I could tell you that it’s because it is too personal for me to share on this platform, but that’s not why. 

I could tell you that it’s because the incident that happened to me “wasn’t that bad” since “it only happened once” and it was at the hands of a classmate in grade school who probably didn’t even understand what he was doing at the time. But that’s not why either, and I think I’ve missed the point of the #metoo movement if I believe subtle incidents of sexual assault are not worth talking about.

The reason I almost didn’t share it, is that I had forgotten I had a #metoo story. 

Oh, I remember what happened in detail, but the fact that I was violated has not figured prominently in my memory. Rather, it was the empowerment I received by the action my mom took on my behalf that made the greatest impression on me.  

I was in the 4th grade and attending the little school run by the Lutheran church my family attended. We were a close-knit community, so I had been with the same classmates ever since kindergarten. Most of us also went to church and Sunday school together. 

At one point during that school year, I heard hushed whispers and giggles surrounding a rumor that “Timothy”* had touched “Stephanie’s”* private parts on the playground.

I wondered if the story was really true, but I didn’t have to wonder for long. Shortly after the rumor began, I was standing in the lunch line when I felt a tap on my shoulder.  I turned around to see Timothy grinning. 
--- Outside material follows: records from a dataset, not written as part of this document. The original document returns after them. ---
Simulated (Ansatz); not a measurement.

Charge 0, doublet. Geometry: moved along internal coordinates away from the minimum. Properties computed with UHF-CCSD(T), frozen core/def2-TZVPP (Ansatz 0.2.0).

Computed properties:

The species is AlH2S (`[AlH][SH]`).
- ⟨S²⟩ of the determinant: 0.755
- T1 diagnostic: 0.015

“Hey Erika!” he said, “Did you hear what I did to Stephanie?” Before I had a chance to respond, he groped my chest and touched my crotch.  Laughing, he disappeared in a flash, and my jaw dropped as I processed what he had just done.

Later on at home that day, I spoke with my mom in private. I told her what Timothy had done to me. I’m sure she spoke reassuring words to me when I told her, but I can’t remember any of them. What I do remember is the swift the action she took on my behalf. She made a beeline for the kitchen counter, opened a drawer, pulled out the church directory, and phoned Timothy’s parents. I could tell his father had picked up the phone on the other end. Embarrassed, I retreated to my bedroom, not wanting to overhear any of that phone conversation.

The next day in the lunchroom, a sincerely different Timothy walked toward me. This time he wasn’t smiling. He was meekly looking down at his feet. When he spoke, his voice was shaking.

“Erika, I’m sorry for what I did to you yesterday,” he said. “I will never do it again.”

“I forgive you,” I said.  Timothy’s face showed relief. 

I will never know what Timothy’s father said to him after that phone conversation. I do know that as a result, I was placed in a position of power. Timothy’s was the position of embarrassment. The embarrassment I felt because of Timothy’s actions was fleeting. The empowerment I was imbued with after my mom talked with Timothy’s dad has lasted for 27 years and counting.  

I also think about Timothy. I think about how I was not the first girl who Timothy violated. The actions taken by my mom and in turn by Timothy’s dad likely prevented him from doing the same thing to another girl in our class. I’m thankful for Timothy’s sake that his father corrected him. He learned what it felt like to be embarrassed by his actions when he apologized to me. I wonder what the impact would be if more grade school boys received such correction when warranted?

I’m not happy #metoo stories exist. But I’m glad these strong examples shone through in the midst of my #metoo. They help me remember I am NOT powerless as a mom raising kids in a #metoo world.

To make the most of the examples I found in my own #metoo, I decided to make a list of what I can do to empower my own kids today. I can only pray that I can do this as well as my own mom did. 

  • I can foster availability and safety within my relationship with my kids.
  • When my kids confide in me about things that happen to them, I can be a loving and consistent listener.
  • If I learn that someone has harmed my children I can take swift action on their behalf.
  • I can’t control the reactions of those I may need to confront, but I won’t shy away from doing so when necessary.
  • I can’t ensure that others will respond as well as Timothy’s dad did, but I can share his example with my circle of friends and relatives-especially the dads among them.
  • I can’t reverse what my children may have already experienced, but I can look for ways to invite them into positions of power when they feel powerless. 

Would you add anything to my list? 

*Please note: The names mentioned in the story have been changed.

4 COMMENTS

  1. Thank you for sharing, Erika!!! I hate that you had a #metoo experience, but love that you and your mom turned it into something you can look back on and say that you’ve learned an important lesson. Great tips!

    • Thanks so much for that encouragement. I hope I was able to give some small encouragement to you and other readers! Blessings to you.